The movie’s visual palette is even more immersive. Dosunmu and Young embrace stillness and shadow, emphasizing natural lighting and a cold, indifferent frame that feels off-center and uncomfortable at times, almost as if the movie knows it’s peeking in on something it shouldn’t be. Editor Oriana Soddu follows suit: interactions between characters rarely go into conventional coverage, instead staying on Pfeiffer as she struggles through a tortured close-up or on the space around her (sometimes wide and barren, sometimes oppressively claustrophobic) as she tip-toes her way through it. This is rarely showy, though, and even the most off-kilter shots manage to not draw attention to themselves. Phillip Miller’s soundtrack compliments the visuals by pairing eerie, discordant notes (reminiscent of 2017’s mother!, also starring Pfeiffer) with long and haunted silences that become completely unbearable during the movie’s tenser moments. Conventional wisdom tells us that motion pictures are supposed to, well, move, but Where Is Kyra? proves that the stillest of frames can bore into our memory just as effectively.

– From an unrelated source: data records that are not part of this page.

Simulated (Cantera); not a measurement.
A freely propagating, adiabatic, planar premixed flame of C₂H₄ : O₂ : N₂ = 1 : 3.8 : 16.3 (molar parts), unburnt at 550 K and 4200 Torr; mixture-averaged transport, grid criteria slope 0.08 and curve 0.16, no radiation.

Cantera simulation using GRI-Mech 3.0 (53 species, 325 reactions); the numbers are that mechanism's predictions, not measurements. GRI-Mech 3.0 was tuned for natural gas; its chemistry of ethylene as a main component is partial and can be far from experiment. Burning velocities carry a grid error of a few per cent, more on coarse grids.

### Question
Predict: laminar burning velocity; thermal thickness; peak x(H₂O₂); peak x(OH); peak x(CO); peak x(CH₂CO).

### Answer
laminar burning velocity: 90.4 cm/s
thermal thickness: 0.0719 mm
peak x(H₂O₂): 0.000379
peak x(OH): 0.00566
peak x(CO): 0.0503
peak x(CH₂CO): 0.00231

None of this would matter if not for Michelle Pfeiffer’s stellar lead performance, which (again) would be getting serious buzz had this been a mainstream release. Kyra is anxious, tired, and in over her head. She’s doing everything right, she maintains – smiling at potential employers, filling out the appropriate forms, and making solemn promises to her landlord that she needs just One More Week. We like Kyra; we feel her pain when — after acing an interview — she knocks over a pencil cup and bends down to reveal her unzipped skirt (like everything in her wardrobe, it’s too small). She’s ashamed, embarrassed. She’s inches short of every opportunity, and she’s starting to come unhinged. There’s a grim meta quality to watching one of the biggest female movie stars of the ‘80s and ‘90s lament the absence of suitable “roles” to play in middle age, and the fact that she’s forced to dress as her much older mother to survive (women in Hollywood are either 25 or 75) almost tips the movie over into black comedy. Kyra makes terrible choices, but they’re the only ones she has.
Despite all the possible textual interpretations, Where Is Kyra? manages to avoid sweeping or preachy statements about the decaying American Dream or a lone woman’s place in a cruel and unforgiving modern economy. Dosunmu and co-screenwriter Darci Picoult (who also collaborated on 2013’s Mother of George) keep the story and tone grounded, letting the audience do the work as they see fit. The movie doesn’t judge Kyra, even when its characters do. It doesn’t tell us how to feel about her or insist that she’s been unfairly treated by the System. No one thinks about the System when they’re haggling for an extra $10 for yet another precious family heirloom. No one researches sentencing guidelines when they’re forging their dead mother’s identity to pay down four months of overdue rent. Where Is Kyra? has no illusions about the world or the people in it, and we should expect nothing less than the truth, however cold and unforgiving that truth may be.